February 2016 newsletter
Atlas in a Box is our fully featured search and analytics engine on a powerful server. Our clients have the option of running the Atlas platform in the cloud or their own data center. This is either by choice or sometimes mandated by regulations. With “Atlas in a box” we can drive down the cost of operation, compared to publicly available cloud services like Azure or AWS. You will get significantly more performance for the same investment. This is particularly interesting as we are building out our analytics capabilities, which benefits from more CPU and memory.
For our initial configuration, we have opted for an 8-core 3GHz server with plenty or RAM and raided disks. This provides instant replication and parallel processing. While we are still waiting for the final results of our benchmark tests, the initial results look very promising. We offer this option to clients as an alternative to the “traditional” cloud service. The server will ship fully configured; all the client has to do is insert it into an empty slot. ‘Atlas in a Box’ can also be supplied as a VM image to be applied ‘on your own servers without hassle.
Enjoy reading our February Newsletter, and please feel free to contact us and let us know your thoughts or requests for articles in future newsletters.
John Boere, founder & CEO
Cliffhanger Solutions Inc.
See John Boere Presenting at GE’s Americas Software Summit in Orlando, February 29 to March 4, 2016
GE invited John, founder, and CEO of Cliffhanger Solutions, to present at their Americas Software Summit.

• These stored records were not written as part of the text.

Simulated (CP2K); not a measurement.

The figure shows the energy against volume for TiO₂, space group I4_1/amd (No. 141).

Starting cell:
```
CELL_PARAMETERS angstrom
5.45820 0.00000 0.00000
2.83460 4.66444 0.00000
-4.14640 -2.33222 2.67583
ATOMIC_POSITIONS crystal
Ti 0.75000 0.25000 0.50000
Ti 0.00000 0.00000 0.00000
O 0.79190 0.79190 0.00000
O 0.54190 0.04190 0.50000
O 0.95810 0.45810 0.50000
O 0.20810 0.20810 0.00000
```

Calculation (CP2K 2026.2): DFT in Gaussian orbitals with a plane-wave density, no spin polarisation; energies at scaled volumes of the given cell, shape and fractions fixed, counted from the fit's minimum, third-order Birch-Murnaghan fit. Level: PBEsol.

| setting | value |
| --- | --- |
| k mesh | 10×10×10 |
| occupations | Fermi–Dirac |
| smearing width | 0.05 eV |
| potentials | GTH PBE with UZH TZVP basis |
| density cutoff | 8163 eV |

Topic: Using a search engine to keep the lights on
Day: Wednesday, Mar 2nd
Location: Java Sea Room
Track: Technology & Interoperability Track
This annual summit is a place where customers, partners, and GE staff share firsthand experiences and success stories.
They also attend to learn about the latest software developments and innovations across the full spectrum of software solutions for the electric, gas, telco, and water industries and about mobility solutions for all these industries.
John will be explaining how using Search can drastically streamline your operations by preventing outages, reducing outage times, improving customer service, and thus helping your bottom line.
More Specifically, John will explain that the grid isn’t smart until you find an efficient way to analyze its vast amounts of data. Data is being collected from a variety of systems such as SCADA, OMS, AMI, and GIS. The root of the problem is that all this data is in its own data silos, making collaboration much more difficult, both from a technical and organizational perspective. The end result is increased outage times and lower customer service. What we need is an effective mechanism to search and analyze across all these incompatible data sets, preferably in real time. In his presentation, he will show you how we have done that.
Alexander “Arjan” Plomp to Join Cliffhanger Solutions
Having known John for over 20 years from collaborating on previous overseas projects, Arjan has recently joined Cliffhanger Solutions as a CIO. Arjan brings with him over the 20 years of successful worldwide implementation of dozens of (Mobile) GIS applications. Starting as technical GIS consultant, Arjan came to the United States in 1998 and founded the US branch of a GIS and Work Order Management software company. Arjan is technically oriented, and he is also PMP certified to apply solid project management principles to Cliffhanger Solutions’ implementations.
To read more about Arjan’s background refer to his LinkedIn profile.
Analytics: Not Just for the Grid
Clients use our analytics dashboards to monitor the state of the grid, by keeping track of outages, the number of jobs completed, etc. But did you know that the same analytics can also be used to monitor internal systems? The following example monitors one or more servers in the client’s network, in this case the Atlas servers. With a single dashboard, administrators can monitor the health of the server(s), successful and unsuccessful access attempts, including location and network traffic.
Example 1: When the Atlas client apps try to authenticate themselves but fail, the server responds with a 400, 401 or 403 error code. When this happens once it might just be a case of the wrong password, but when it spikes and originates from an unknown location, it is most likely not legitimate. Administrators can then take steps to block access.
Example 2: We simulated a “disk full” resulting in a 500 error code. Since there should never be 500 codes, we can set an alarm to inform system administrators to check on that server. The above examples demonstrate that our analytics dashboards can be used to monitor both the grid, as well as internal support systems used to run the grid, including Atlas itself. The dashboards are available on all desktop browsers and also on iOS and Android tablets running the native Atlas app.